The settlor's intent in creating the trust was clearly to qualify for the marital deduction under s. 2056(b)(7) of the I.R.C. The tax clause in the settlor's will, which was executed on the same day, demonstrates that the settlor thought that the trust qualified for the marital trust deduction. [Note 9] To qualify, the trust must provide the surviving spouse a "qualifying
income interest for life." s. 2056(b)(7)(B). This means the trust must pay income annually or more frequently to the surviving spouse. s. 2056(b)(7)(B)(ii). Because we read the trust as clearly manifesting an intent that it qualify for a marital deduction, it can only be a scrivener's error that caused a clause to be omitted that would have provided for income to be paid to his wife for life on the death of the settlor.

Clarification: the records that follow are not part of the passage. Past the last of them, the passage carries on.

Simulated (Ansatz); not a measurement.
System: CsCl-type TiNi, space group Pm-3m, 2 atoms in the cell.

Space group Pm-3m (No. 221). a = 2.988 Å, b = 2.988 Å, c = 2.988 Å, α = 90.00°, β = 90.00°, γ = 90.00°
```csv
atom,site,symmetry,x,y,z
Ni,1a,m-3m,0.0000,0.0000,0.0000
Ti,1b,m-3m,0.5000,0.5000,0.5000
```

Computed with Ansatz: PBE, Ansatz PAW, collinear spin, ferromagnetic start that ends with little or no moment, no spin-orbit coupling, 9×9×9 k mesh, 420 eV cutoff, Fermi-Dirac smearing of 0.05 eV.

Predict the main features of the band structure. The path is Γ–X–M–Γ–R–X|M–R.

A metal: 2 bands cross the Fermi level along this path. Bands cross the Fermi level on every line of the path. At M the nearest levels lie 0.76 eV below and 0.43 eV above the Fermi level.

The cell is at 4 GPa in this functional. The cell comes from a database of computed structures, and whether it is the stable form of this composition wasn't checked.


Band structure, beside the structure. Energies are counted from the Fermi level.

We are also convinced that the settlor did not intend to deny his wife discretionary use of the principal during her lifetime. [Note 10] The trust was an essential component in the settlor's estate plan. The settlor transferred virtually all his marital assets into this trust. The trust's income and principal were available to the settlor and his wife during his lifetime. The trust, however, omitted any provision for the surviving spouse after the settlor's death. Because we know that the settlor intended to provide income for his wife if he died first and since the trust made principal available for as long as the settlor lived, we conclude that his intent to continue the same arrangement if he should die first is manifest. Babson v. Babson, supra at 104-106 (considering will as a whole, testator intended to take maximum advantage of estate tax deductions even though word "maximum" not used). This conclusion is buttressed by the settlor's will bequeathing all his tangible property to his wife and naming her executrix of his estate. There is no indication that the settlor intended to deprive his surviving spouse of the trust's assets during her lifetime.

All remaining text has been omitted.